Did you read this http://en.wikipedia.org/wiki/Primality_test [*1] especially the chapter "Probabilistic tests" which is the most practical method. Then asking qestion about specific points from *1.

• The chapter Probabilistic tests is using the Miller-Rabin test. the method (as I interpreted it) is not 100% to be trusted. There is a small chance the number is not prime, though the test says it is. – Mixxiphoid Apr 28 '11 at 18:31
• @Mixxiphoid: quote "so k repetitions reduce the error probability to at most 2^−k, which can be made arbitrarily small by increasing k." unquote. Do you realise wat is probability, for example, of 2^-64 ? it is approximately 2^32 times smaller than probability your computer giving nonsense results because of hardware error. – Andrei Apr 28 '11 at 18:36
• A chance is a chance right? Even a small chance can happen, or else the chance wouldn't be there. I need to be 100% sure, not 99,9...999%. And computers were still made be humans, so, they contain errors :). I appreciate your help, but I need a method which ensures me to be 100% sure. – Mixxiphoid Apr 28 '11 at 18:40
• @Mixxiphoid: Even then, you could do the so-called [AKS Algorithm] on any number that the Miller-Rabin says is prime after say, 10 iterations. This would lead to huge time-savings, and still allow you to be 100% sure. : en.wikipedia.org/wiki/AKS_primality_test – davidlowryduda Apr 28 '11 at 18:42
• @mixedmath: "This would lead to huge time-savings." Not really. The primes are too dense, so at best we gain a factor of $\log x$. – Eric Naslund Apr 28 '11 at 19:42

I bet no one can calculate a number higher then 250 trillion to be prime with the sieve of eratosthenes

That is just false. Are you going all the way to $n$ instead of $\sqrt{n}$ when looking for factors?

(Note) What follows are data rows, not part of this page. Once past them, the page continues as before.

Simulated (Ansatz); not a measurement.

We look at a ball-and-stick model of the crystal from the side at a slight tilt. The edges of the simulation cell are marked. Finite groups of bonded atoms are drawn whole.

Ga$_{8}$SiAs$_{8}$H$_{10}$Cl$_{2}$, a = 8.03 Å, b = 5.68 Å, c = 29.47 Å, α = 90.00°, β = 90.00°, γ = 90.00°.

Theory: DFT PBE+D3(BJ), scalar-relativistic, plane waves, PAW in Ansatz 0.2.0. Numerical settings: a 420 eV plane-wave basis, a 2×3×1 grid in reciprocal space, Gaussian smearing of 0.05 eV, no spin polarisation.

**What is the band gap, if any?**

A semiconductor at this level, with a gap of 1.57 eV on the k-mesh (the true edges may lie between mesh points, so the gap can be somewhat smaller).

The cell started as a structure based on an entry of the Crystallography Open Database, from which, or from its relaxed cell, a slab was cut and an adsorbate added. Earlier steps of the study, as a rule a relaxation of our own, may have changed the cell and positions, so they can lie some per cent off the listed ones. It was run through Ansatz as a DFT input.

The first time I ever used java, (which usually isn't noted for its computational prowess) for fun I wrote a silly program that would factor a number $n$ by checking all the odd numbers up to $\sqrt{n}$. (This is my version of "Hello World!")

This is strictly worse then the eratosthenes sieve, and took longest for prime numbers, but it was able to detect primality for numbers up to $9\times 10^{19}$ in less than a second. The only reason it couldn't check larger numbers was because java's "long" only goes up to $9\times 10^{19}.$

So if this trivial program on a old computer using java can check numbers that are $12$ orders of magnitude larger than yours, and $5$ orders of magnitude larger than your theoretical upper bound, there must be a problem with how you are implementing these methods.

Fun note: I never have forgotten that from this program, the number $1234567898765432111$ is prime.

• 1234567898765432111 is prime indeed. – Andrei Apr 28 '11 at 19:01
• About the sieves... read my comment on the answer of @mixedmath. – Mixxiphoid Apr 28 '11 at 19:04
• @Mixxiphoid: That is not my point. What I am saying is, your code must be doing something wrong because the trivial implementation can print out a list of all primes up to $100$ billion without much trouble, and check primality for numbers up to bascially $10^{20}$. And all of this is in Java... – Eric Naslund Apr 28 '11 at 19:08
• Part of my problem was the same issue with the limits of the programming language. C# and Java now know the BigInteger, which is theoretically unlimited. A problem that comes with BigInteger is that it hasn't a root function. Calculating the root of a number without a root function takes much more time... When I use a sieve it will calculate big numbers in a matter of seconds too. – Mixxiphoid Apr 28 '11 at 19:13
• @Mixxiphoid: When you say "As stated clearly in my question" and then state multiple different things, then it is obviously not clear.... – Eric Naslund Apr 28 '11 at 19:31

I am going to expand upon my previous comment and the answer of Andrei. There have been many questions on StackExchange. Recently, there was this thread which was about finding primes of a given size quickly. We also had this question, which I think directly ties into yours.

It was pretty quickly accepted that running through numbers with a couple of Miller-Rabins, and then performing the AKS algorithm on those that got through. Here, there is more information on such tests. In particular, it seems that you want to generate arbitrarily long lists of primes, and thus Miller-Rabin + AKS seems like a great start.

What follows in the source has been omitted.